This site is considered to be eligible for the National Register of Historic Places but has not yet been nominated.
Approximately 0.6 ft3 of artifacts from the site are curated at the Delf Narona Museum in Moundsville.
Radiocarbon dates were calibrated using the 1993 Quaternary Isotope Lab, University of Washington, Calib version 3.0 calibration program. Samples were entered from the Data Input/Output Menu, with the lab error multiplier being "1".
|Feature||Lab No.||Uncalibrated Date||Calibrated Date|
|B1||UGA-5595||AD 1312||AD 1310, 1360|
|B2||UGA-5596||AD 1541||AD 1460|
|SI-3421||AD 1205||AD 1280|
|SI-3422||AD 1610||AD 1520|
|DIC-1555||AD 1270||AD 1300|
|FI||DIC-1556||AD 1190||AD 1280|
|F24||DIC-1652||AD 1480||AD 1440|
|F26||DIC-1653||AD 1380||AD 1400|
|F33||DIC-1654||AD 340||AD 430|
|F38||DIC-1655||AD 970||AD 1028|
This site was revisited by Cultural Resource Analyst's personnel and Bob Maslowski COE archeologist on March 17, 1998. GPS points were taken on the northern and southern extent of the artifact distribution on the eroded shoreline.. The locations of the four auger holes and one excavation unit were recorded as GPS points. In addition, a GPS point was taken at the location of the old gas pipeline with the intent that this landmark could be used to establish the locations of University of Pittsburgh excavation units on the current ground surface. Limited testing, with the use of augers and the excavation of a 1 x 1 m unit was conducted to determine the presence of intact deposits. The results of these investigations are presented below
Site 46SU3 occupies an alluvial landform located on the west side of New River that in large part is inundated by Bluestone Reservoir. A narrow forested section of the landform located above normal pool forms a small island. Over the years mechanical processes including wave action and current flow have negatively impacted cultural bearing deposits. Data obtained in 1996 by personnel from the United States Corps of Engineers Waterways Experiment Station (WES) indicates that this part of the site has experienced a net soil/sediment loss of about 1.0 m since the impoundment of the reservoir, while the forested part of the island (i.e. highest elevations above normal pool) has received a net sediment gain of several feet (Dunn et al. 1996:67, 70). As recorded in Corps and WVSHPO files and reported in the literature (e.g., see site boundaries reported by Applegarth et al. 1978:5, Figure 4), the site has an irregular outline which excludes all the area located above normal pool.
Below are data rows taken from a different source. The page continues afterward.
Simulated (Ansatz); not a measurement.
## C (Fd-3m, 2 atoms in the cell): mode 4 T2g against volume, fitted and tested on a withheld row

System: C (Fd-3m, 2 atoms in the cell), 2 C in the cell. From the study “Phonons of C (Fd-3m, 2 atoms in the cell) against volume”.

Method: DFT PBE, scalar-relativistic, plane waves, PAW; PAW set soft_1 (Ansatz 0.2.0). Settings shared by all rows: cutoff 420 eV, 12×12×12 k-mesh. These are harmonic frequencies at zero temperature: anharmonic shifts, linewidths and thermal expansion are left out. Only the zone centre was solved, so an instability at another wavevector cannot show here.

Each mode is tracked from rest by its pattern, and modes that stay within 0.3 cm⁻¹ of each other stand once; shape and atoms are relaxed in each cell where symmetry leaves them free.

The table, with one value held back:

Cultural Resource Analysts' personnel visited site 46SU3 to determine whether intact site deposits were located beneath the surface of the forested island. The exploratory investigation consisted of the excavation of three bucket auger cores and the cleaning of a small section of eroded bank. The auger was equipped with a 10 cm diameter bucket. Locations for the auger cores were randomly selected based on the distribution of cultural material exposed along the adjacent shorelines and accessibility. Cores were placed at approximate distances of 10 (C-3), 20 (C-2) and 30 (C-1) meters downstream from the island's southernmost point. Soil/sediment deposits recovered from the auger were carefully examined for cultural and natural inclusions, but were not sifted.
Data generated during the investigation indicated that the southwestern part of the island (upstream section) contained buried Fort Ancient deposits. C-2 and C-3 produced similar stratigraphic data, with approximately 0.7 to 1.1 m of post-occupational historic alluvium overlying the Fort Ancient deposits. Texture of this stratigraphic unit varied with depth and location, ranging from sand to sandy loam to very fine-grained silty-clay. Organic debris including leaf litter and partially deteriorated pieces of wood were common throughout the deposit. Directly beneath the historic alluvium a deposit of dark gray brown (10YR3/1-3/2) silty sand to sand loam containing debris associated with the Fort Ancient occupation was encountered. Shell tempered ceramics, small pieces of unburned bone, mussel shell and wood charcoal and thermally altered rock were identified. The artifact bearing deposit appeared to be at least 30 cm. However, in C-3 the thickness of the cultural bearing stratum was at least 70 cm (extending to ~1.8 mbs), suggesting that a pit feature or midden anomaly was encountered.
The excavation of C-1 produced negative results. The relatively thick deposit of historic alluvium was identified overlying coarser grained deposits lacking cultural inclusions. The excavation of this core was terminated at approximately 1.8 m below surface.
Examination of cut bank on the New River side of the island found a similar stratigraphic sequence as discussed above. A ~50-70 cm deposit of historic alluvium (root zone) was positioned directly above a darker sand loam containing a wide range of cultural debris including Fort Ancient shell tempered ceramics. At this location the artifact bearing deposit was approximately 20 cm thick.
Exploratory subsurface work conducted at 46SU3 in 1998 confirmed the presence of intact Fort Ancient deposits located approximately 1.0 m beneath the surface of the upstream part of the island. Based on the distribution of artifacts along the eroded shorelines (New River and backchannel sides of island) and data generated during augering, as much as 200-400+ m2 of intact deposits might be present.